Question

Se combinan 40g de SO2 y 25g de O2, determine el porcentaje en masa del exceso con respecto a su masa inicial. So2 + O2 --> SO3
P.A.(S=32 ; O=16)

Answer 1

Answer : The percentage mass of excess with respect to initial mass is 60.0 %

Solution : Given,

Mass of $SO_2$ = 40 g

Mass of $O_2$ = 25 g

Molar mass of $SO_2$ = 64 g/mole

Molar mass of $O_2$ = 32 g/mole

First we have to calculate the moles of $SO_2$ and $O_2$.

$\text{ Moles of }SO_2=\frac{\text{ Mass of }SO_2}{\text{ Molar mass of }SO_2}=\frac{40g}{64g/mole}=0.625mole$

$\text{ Moles of }O_2=\frac{\text{ Mass of }O_2}{\text{ Molar mass of }O_2}=\frac{25g}{32g/mole}=0.781mole$

Now we have to calculate the limiting and excess reagent.

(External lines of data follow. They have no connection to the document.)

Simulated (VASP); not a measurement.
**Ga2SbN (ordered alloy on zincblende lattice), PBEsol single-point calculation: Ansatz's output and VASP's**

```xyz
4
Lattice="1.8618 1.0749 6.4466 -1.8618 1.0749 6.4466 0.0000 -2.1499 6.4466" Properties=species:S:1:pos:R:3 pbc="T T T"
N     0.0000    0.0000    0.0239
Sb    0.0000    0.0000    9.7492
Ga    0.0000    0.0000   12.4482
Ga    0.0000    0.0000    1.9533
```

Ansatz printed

The balanced chemical reaction is,

$2SO_2(s)+O_2(g)\rightarrow 2SO_3(s)$

From the balanced reaction we conclude that

As, 2 mole of $SO_2$ react with 1 mole of $O_2$

So, 0.625 moles of $SO_2$ react with $\frac{0.625}{2}=0.312$ moles of $O_2$

From this we conclude that, $O_2$ is an excess reagent because the given moles are greater than the required moles and $SO_2$ is a limiting reagent and it limits the formation of product.

Now we have to calculate the excess moles of $O_2$

Excess moles of $O_2$ = Required moles - Given moles

Excess moles of $O_2$ = 0.781 - 0.312 = 0.469 mole

Now we have to calculate the excess mass of $O_2$

$\text{ Mass of }O_2=\text{ Moles of }O_2\times \text{ Molar mass of }O_2$

$\text{ Mass of }O_2=(0.469moles)\times (32g/mole)=15.0g$

Excess mass of $O_2$ = 15.0 g

Initial mass of $O_2$ = 25 g

Now we have to calculate the percentage mass of excess with respect to initial mass.

$\text{Percentage}=\frac{\text{ Excess mass of }O_2}{\text{ Initial mass of }O_2}\times 100$

$\text{Percentage}=\frac{15.0g}{25g}\times 100=60.0\%$

Therefore, the percentage mass of excess with respect to initial mass is 60.0 %